Painting on silk is like dyeing silk - many layers of colours must absorb into the fibre of the silk. The artist normally uses watercolour. The painting’s expressiveness is revealed by the finesse and smoothness of silk. The artist’s delicate strokes and block colours lively mingle together to bring out the vibration and vitality of the painting. The final step sees the artist put the silk artwork on canvas using rice paste. Some artists may prefer leaving silk on stretcher bars as a finished artwork.
"Sleeping Beauty" by Bui Tien Tuan
Painting by Vietnamese artist auctioned for USD1.4 million at Christie's Hong Kong - breaking the records
Painting by Vietnamese artist auctioned for USD1.4 million at Christie's Hong Kong - breaking the records
On 26 May 2019, several lots of Vietnamese paintings put on auction at Christie's Hong Kong. Amongst 38 paintings auctioned, the highest price attained for and oil painting by artist Le Pho (1907 - 2001), titled "Nude". It was estimated for 6m Hong Kong dollars but sold for HK$10,925,000 (1,398,179 USD). The second highest bid was for To Ngoc Van's silk painting "Disillusionment", at US$1.168 million. To Ngoc Van is the late father of artist To Ngoc Thanh (https://www.hanoiarthouse.co.uk/to-ngoc-thanh.html). A lacquer painting by master artist Nguyen Gia Tri (1908-1993) auctioned for equiv. US$120,000. Tri had several paintings auctioned at Christie's and Sotherby's, and his lacquer painting "Mua Xuan Bac Trung Nam" is Vietnam's national treasure, being displayed at Ho Chi Minh City Fine Art Museum.
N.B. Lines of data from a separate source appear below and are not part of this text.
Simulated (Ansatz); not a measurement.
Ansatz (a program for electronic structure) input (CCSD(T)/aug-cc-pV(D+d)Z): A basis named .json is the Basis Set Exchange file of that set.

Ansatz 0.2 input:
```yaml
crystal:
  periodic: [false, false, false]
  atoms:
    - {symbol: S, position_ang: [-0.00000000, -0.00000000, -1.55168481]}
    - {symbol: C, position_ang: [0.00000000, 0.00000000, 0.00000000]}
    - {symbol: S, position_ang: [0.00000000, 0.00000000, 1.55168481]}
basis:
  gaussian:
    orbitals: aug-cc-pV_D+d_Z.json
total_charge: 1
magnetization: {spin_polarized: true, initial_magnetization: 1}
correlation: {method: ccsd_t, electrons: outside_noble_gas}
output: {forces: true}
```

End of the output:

Most of artists were the first generation and students of Hanoi College of Fine Arts (École des Beaux-Arts de l’Indochine) and their paintings are sought after after by collectors.
"Nude", Le Pho, oil on canvas. Image: Christie's
"Les Désabusées" (Disillusionment), To Ngoc Van, ink and gouache on silk. Image: Christie's
Vietnamese painting sold for a record 1.2 million USD at Sotherby's
A painting by 20th-century Vietnamese painter Le Pho has been sold for nearly US$1.2 million at Sotheby's auction in Hong Kong in April 2017, setting a new record for the highest priced Vietnamese painting ever.
The painting, titled "Doi Song Gia Dinh" (Family Life) depicts an intimate family moment during a leisurely day. It features the image of a mother and child against a lively background of people on the move: the toddler rests his head on his mother’s lap, clutching her knee, while the woman rests her palms on the boy’s hands and head, tilting her head down in a nurturing manner.
The painting, completed using ink and gouache on a silk canvas, was finished somewhere between 1937 and 1939.
The auction was organised by Sotheby’s, one of the world’s most prestigious fine arts auction house, "Doi song Gia dinh" was sold for $1,172,080, shattering the previous record held by another of Pho’s paintings, "Nhin Tu Dinh Doi" (View From The Hilltop), which was sold for more than $844,000 in 2014.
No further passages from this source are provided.